Synopsis: A hack Hollywood screenwriter, Gil (Owen Wilson) with dreams of being a novelist visits Paris with his fiancé (Rachel McAdams) and her parents There he finds a portal to the 1920s where he meets the icons of  20th century literature.
Like a highly competent cabinet-maker, every year for the past two decades or so, Woody Allen has turned out a new piece of work – skilfully made using the best materials but a far cry from the highwater years 1977 (Annie Hall) to 1986 (Hannah And Her Sisters). Post-Mia Farrow, Allen scaled back his ambition and permuted into a seemingly compulsive but no more than safely efficient filmmaker. During this time, various of his output have enticed the occasional “return to form” cry from reviewers, but the general assessment has been one of qualitative slightness and, consequently, a diminishing reputation for the once-lauded director.

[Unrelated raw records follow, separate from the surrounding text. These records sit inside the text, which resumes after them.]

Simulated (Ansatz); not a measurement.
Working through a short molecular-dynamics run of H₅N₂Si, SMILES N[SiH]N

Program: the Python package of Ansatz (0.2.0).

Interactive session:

Although Midnight In Paris has had its fair share of critical encomiums (with an inexplicability that no doubt would amuse the director it was also a box office success grossing $120m worldwide and being Allen's most commercially successful film) it is very much of muchness  both in form and content with Allen's journeyman approach. He does retro very well (Radio Days, 1987, and Zelig,1983, are delights in this respect) and his Paris in the 1920s, in terms of production values, is classily done. But what lets his film down is a script (which in an other remarkable twist won an Oscar) which is largely a pastiche of Modernist name-dropping and formulaically recycled ideas albeit in a typically reassuring package. All the usual suspects of the 1920s American diaspora in Paris are ticked off and, too often, ticked off again and again whilst Owen Wilson plays the usual Allen schmuck protagonist, agonizing over his artistic credibility and worrying about dying but, as ever, getting the gal.

If the retro part of the film is pretty enough to look at though a grind to listen to, the contemporary part of the film, with puppy dog Gil tagging around after his vacuous betrothed and her smug parents is lame. Allen used to be a master of the witty one liner but one line is exactly what you get here as he makes fun of the Philistines. Michael Sheen appears briefly only to disappear without explanation, there’s a set-up about a gift that Gil has for his fiancé that simply evaporates and as usual, pretty women dote on Allen’s alter ego with inexplicable avidity. And for that matter why time-travelling Gil is accepted into the bosom of Gertrude Stein's literary salon is never explained. Better not to ask.

In what is a watered-down replay of the marvellous "Rhapsody In Blue" opening of Manhattan (1979), Midnight In Paris begins with picture-postcards views of the City of Lights, underscored by a bouncy trad jazz number. If the sound of that floats your boat then by all means hop aboard. If not, forget it. 

FYI: If you'd like to see the same subject-matter done well, hunt down Allen Rudolph's The Moderns (1988).